From e60e3e0dea0e900978d2d1c1fbcbbd4374b5a4a8 Mon Sep 17 00:00:00 2001
From: zxdawn <xinzhang1215@gmail.com>
Date: Fri, 28 May 2021 21:24:17 +0800
Subject: [PATCH 1/2] set bin without data to fill_value

---
 pyresample/bucket/__init__.py | 16 ++++++++++++----
 1 file changed, 12 insertions(+), 4 deletions(-)

diff --git a/pyresample/bucket/__init__.py b/pyresample/bucket/__init__.py
index ad0cf22e9..66c5296c0 100644
--- a/pyresample/bucket/__init__.py
+++ b/pyresample/bucket/__init__.py
@@ -139,13 +139,17 @@ def _get_indices(self):
         target_shape = self.target_area.shape
         self.idxs = self.y_idxs * target_shape[1] + self.x_idxs
 
-    def get_sum(self, data, skipna=True):
+    def get_sum(self, data, fill_value=np.nan, skipna=True):
         """Calculate sums for each bin with drop-in-a-bucket resampling.
 
         Parameters
         ----------
         data : Numpy or Dask array
             Data to be binned and summed.
+        fill_value : float
+            Fill value to mark missing/invalid values in the input data,
+            as well as in the binned and averaged output data.
+            Default: np.nan
         skipna : boolean (optional)
                 If True, skips NaN values for the sum calculation
                     (similarly to Numpy's `nansum`). Buckets containing only NaN are set to zero.
@@ -180,6 +184,10 @@ def get_sum(self, data, skipna=True):
         # TODO remove following line in favour of weights = data when dask histogram bug (issue #6935) is fixed
         sums = self._mask_bins_with_nan_if_not_skipna(skipna, data, out_size, sums)
 
+        # set bin without data to fill_value if fill_value exists
+        if ~np.isnan(fill_value):
+            sums = da.where(sums == 0, fill_value, sums)
+
         return sums.reshape(self.target_area.shape)
 
     def _mask_bins_with_nan_if_not_skipna(self, skipna, data, out_size, statistic):
@@ -190,7 +198,7 @@ def _mask_bins_with_nan_if_not_skipna(self, skipna, data, out_size, statistic):
             statistic = da.where(nan_bins > 0, np.nan, statistic)
         return statistic
 
-    def _call_pandas_groupby_statistics(self, scipy_method, data, fill_value=None, skipna=None):
+    def _call_pandas_groupby_statistics(self, scipy_method, data, fill_value=np.nan, skipna=None):
         """Calculate statistics (min/max) for each bin with drop-in-a-bucket resampling."""
         import dask.dataframe as dd
         import pandas as pd
@@ -236,8 +244,8 @@ def _call_pandas_groupby_statistics(self, scipy_method, data, fill_value=None, s
         # TODO remove following line in favour of weights = data when dask histogram bug (issue #6935) is fixed
         statistics = self._mask_bins_with_nan_if_not_skipna(skipna, data, out_size, statistics)
 
-        # set bin without data to fill value
-        statistics = da.where(counts == 0, fill_value, statistics)
+        # set bin without data to fill_value
+        statistics = da.where(np.in1d(counts, [0, fill_value]), fill_value, statistics)
 
         return statistics.reshape(self.target_area.shape)
 

From f2e171b3692996497fb023d378ebe08a2ac2c1de Mon Sep 17 00:00:00 2001
From: zxdawn <xinzhang1215@gmail.com>
Date: Mon, 31 May 2021 11:04:27 +0800
Subject: [PATCH 2/2] use np.isin which supports dask

---
 pyresample/bucket/__init__.py | 2 +-
 1 file changed, 1 insertion(+), 1 deletion(-)

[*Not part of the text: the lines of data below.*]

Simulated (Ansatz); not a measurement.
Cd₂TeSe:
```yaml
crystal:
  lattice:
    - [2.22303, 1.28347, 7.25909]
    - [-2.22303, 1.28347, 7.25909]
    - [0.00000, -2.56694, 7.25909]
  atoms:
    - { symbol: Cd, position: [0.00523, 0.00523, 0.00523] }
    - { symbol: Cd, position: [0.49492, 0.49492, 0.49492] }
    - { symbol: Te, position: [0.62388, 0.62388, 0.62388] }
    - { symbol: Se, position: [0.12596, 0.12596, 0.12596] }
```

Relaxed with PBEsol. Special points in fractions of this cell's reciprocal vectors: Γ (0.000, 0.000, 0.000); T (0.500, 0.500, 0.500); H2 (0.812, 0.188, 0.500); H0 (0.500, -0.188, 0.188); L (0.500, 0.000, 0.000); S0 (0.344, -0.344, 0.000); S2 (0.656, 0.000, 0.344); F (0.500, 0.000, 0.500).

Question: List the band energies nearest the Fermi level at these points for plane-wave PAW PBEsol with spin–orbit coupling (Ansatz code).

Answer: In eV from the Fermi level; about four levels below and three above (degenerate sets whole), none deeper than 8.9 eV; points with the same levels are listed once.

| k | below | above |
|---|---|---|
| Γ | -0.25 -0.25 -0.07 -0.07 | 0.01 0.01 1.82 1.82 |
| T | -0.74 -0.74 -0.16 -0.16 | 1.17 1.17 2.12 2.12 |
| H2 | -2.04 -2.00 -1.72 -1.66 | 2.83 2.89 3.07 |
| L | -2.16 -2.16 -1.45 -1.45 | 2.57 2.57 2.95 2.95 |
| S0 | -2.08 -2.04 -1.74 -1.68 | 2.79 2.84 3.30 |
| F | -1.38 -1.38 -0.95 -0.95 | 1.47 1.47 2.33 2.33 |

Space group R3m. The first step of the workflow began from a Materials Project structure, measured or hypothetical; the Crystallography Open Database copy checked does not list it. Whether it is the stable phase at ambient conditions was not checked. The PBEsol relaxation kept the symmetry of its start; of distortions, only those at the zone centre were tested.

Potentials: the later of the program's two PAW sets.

diff --git a/pyresample/bucket/__init__.py b/pyresample/bucket/__init__.py
index 66c5296c0..1f39cc0b6 100644
--- a/pyresample/bucket/__init__.py
+++ b/pyresample/bucket/__init__.py
@@ -245,7 +245,7 @@ def _call_pandas_groupby_statistics(self, scipy_method, data, fill_value=np.nan,
         statistics = self._mask_bins_with_nan_if_not_skipna(skipna, data, out_size, statistics)
 
         # set bin without data to fill_value
-        statistics = da.where(np.in1d(counts, [0, fill_value]), fill_value, statistics)
+        statistics = da.where(np.isin(counts, [0, fill_value]), fill_value, statistics)
 
         return statistics.reshape(self.target_area.shape)